Once Upon a Time Antiques cover
Description Once Upon a Time is an antique (and more!) store that will be located in the building that was originally the Alcazar Theatre, built in 1892 in Snohomish, WA.

The Alcazar Theatre was built by a Mr. Jackson, owner of the Jackson Wharf at the base of Maple Avenue and the Jackson Row Houses at Maple and Pearl, behind the Carnegie Library Building. Opening night was noted in the November 11, 1892 issue of the Snohomish County Tribune: “Passing through the broad arched entrance, the auditorium, 33 x 45 feet in size, with a seating capacity of 350 persons, is reached. In construction and decoration no expense has been spared, and the desired result, a theater first-class in all its appointments has been attained.”
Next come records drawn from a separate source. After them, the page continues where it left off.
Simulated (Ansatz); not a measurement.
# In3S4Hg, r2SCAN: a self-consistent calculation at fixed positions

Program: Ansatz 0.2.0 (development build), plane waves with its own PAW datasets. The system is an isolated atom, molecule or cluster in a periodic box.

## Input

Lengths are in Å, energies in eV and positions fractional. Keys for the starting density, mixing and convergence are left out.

The Snohomish Historical Society archives has one theater program in its collection from the Alcazar of a production presented by the Snohomish Public Library, on April 8, 1904, titled, “The Mystic Midgets.” The program boasts: “100 Of Our Talented Young People.” And in 1906, a young Al Jolson, new on the vaudeville circuit, moved his act to the Alcazar when his booking in Everett fell through.

Charles H. Crippen is listed as the proprietor of the theater in 1909, and three years later the address, 609 First Street, is a listing for furnished rooms, which were on the second floor, with the main floor occupied as the Eastside Garage.

By the 1970s the building had found a new calling as a secondhand store, known as The Snohomish Exchange. With the establishment of Snohomish’s Historic District in 1973, it was upgraded to an antiques store and it held down the east end of Snohomish’s new moniker “the antique capital of the Northwest.”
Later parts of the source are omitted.